IFEX members highlighted International Women's Day on 8 March by honouring women journalists, writers and activists for their courage and tenacity in combating corrupt regimes, abuses of power and human rights violations. Many have faced arrest, beatings, imprisonment, and some have been murdered, for speaking out.

The Writers in Prison Committee of International PEN (WiPC) marked the day by honouring 14 women who are part of a recent campaign, "Because Writers Speak Their Minds – 50 Years of Defending Freedom of Expression," showcasing 50 writers worldwide. They include Nawal El-Saadawi, known for her feminist writings and criticism of the Egyptian government; she has been imprisoned, received death threats, and her books have been banned. WiPC commemorated Alaíde de Foppa de Solórzano, a leading Guatamalan writer and activist who ran a weekly feminist radio programme in the late 1970s and was among the thousands of disappeared. Martha Kumsa, an Ethiopian journalist and rights activist, is now in Canada after spending nine years in prison. In Russia, nine women journalists have been killed since 1992, including Anna Politkovskaya and Natalia Estemirova. Among 900 writers and journalists who suffered attacks recorded by the WiPC during 2009, 52 are women.

In a statement on 8 March, ARTICLE 19 emphasised the "importance of gender equality as a key component of the right to freedom of expression," commemorating women who have fought for freedom of expression. In Nepal, Uma Singh was the first female journalist to be murdered, stabbed to death by about 15 men in January 2009. And in Brazil, Thais Corral, an expert in social communications and veteran activist for economic and social justice, created a women's radio network linking 400 women's radio programmes and their communities throughout Brazil. The network aims to empower women community leaders to develop their own radio programmes.

Reporters Without Borders (RSF) produced a profile with portraits of six women, six stories emblematic of the fight for press freedom. The profiles include Bulgarian journalist Anna Zarkova, Burmese video reporter Hla Hla Win, Mexican crime reporter María Esther Aguilar Cansimbe, journalist Tawakol Karman – head of the Yemeni NGO Women Journalists Without Chains, Tunisian rights activist and academic Zakia Dhifaoui and radio journalist Isha Jallow from Sierra Leone. The work of Uzbek photographer Oumida Akhmedova, who has faced harassment because the authorities do not approve of the image of the country presented in her photos, is featured on the publication's cover.

IFEX members belonging to the Tunisia Monitoring Group and the IFEX Gender Working Group sent a letter to the United Nations bringing attention to slander and abuse faced by women journalists and activists in Tunisia, which the groups say "has a long history of promoting women's rights." Smear campaigns against journalists and activists target prominent critical journalists and activists. Women are portrayed in government-backed newspapers and websites as "sexual perverts," "prostitutes," and "traitors on the payroll of foreign governments or groups."
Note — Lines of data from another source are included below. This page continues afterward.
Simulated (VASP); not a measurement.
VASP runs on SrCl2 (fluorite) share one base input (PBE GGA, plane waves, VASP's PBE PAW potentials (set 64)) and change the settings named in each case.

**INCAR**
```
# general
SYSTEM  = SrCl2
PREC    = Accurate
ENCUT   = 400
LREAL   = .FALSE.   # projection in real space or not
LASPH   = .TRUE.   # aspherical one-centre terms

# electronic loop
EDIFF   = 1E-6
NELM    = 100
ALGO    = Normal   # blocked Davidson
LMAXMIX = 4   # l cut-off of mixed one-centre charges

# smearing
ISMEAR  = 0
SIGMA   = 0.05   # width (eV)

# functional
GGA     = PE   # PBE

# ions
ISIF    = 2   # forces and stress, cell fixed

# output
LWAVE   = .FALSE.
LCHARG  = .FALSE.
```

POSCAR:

Vocal women are constantly persecuted to stop them from doing their work. Journalists Sihem Bensedrine and Naziha Réjiba (also known as Um Ziad) of IFEX member the Observatoire de la Liberté de la Presse, de L'Edition et de la Création (OLPEC) are under strict surveillance; their homes and phone lines are monitored. Journalist Faten Hamdi of Radio Kalima was hit in the face by police officers in February 2010. Blogger Fatma Riahi was arrested in November 2009, her blog censored. Family members of jailed prisoners of opinion have also been targeted by the police, including Samia Abbou, whose husband is former prisoner Mohamed Abbou, and Azza Zarrad, wife of jailed journalist Taoufik Ben Brik, who is critically ill. Many other women journalists, human rights defenders, academics and lawyers have been subjected to travel restrictions, police monitoring, assault and smear campaigns.

Freedom House also launched a new report, "Women's Rights in the Middle East and North Africa: Progress Amidst Resistance." In Iran, restrictions on free speech have led to the closure of leading women's rights publications, and women activists and journalists are routinely imprisoned, says the report. Throughout the region, women are subjected to restrictions on freedom of association and press freedom.

In Bahrain, the International Federation of Journalists (IFJ) brought together women journalists from 15 journalists unions from across the Arab region and the Middle East from 6-8 March. Discussions were held on gender equality and leadership in the media. IFJ reports that only 27 percent of the workforce in media outlets is women, with women making up just 21percent of the union membership. IFJ also launched its regional study, "Gender Fact Sheets on Women Journalists in the Middle East and the Arab World."

And on the global airwaves, the Women's International Network of the World Association of Community Radio Broadcasters (AMARC-WIN) celebrated on 8 March by launching a webcast that runs until 31 March, dedicated to women and gender issues. The theme is "Empowering and Celebrating Women as Agents of Recovery" with multilingual documentaries, interviews, debates, poetry and music produced by community broadcasters from Asia-Pacific, Middle East, Africa, Europe, North America and Latin America, and the Caribbean.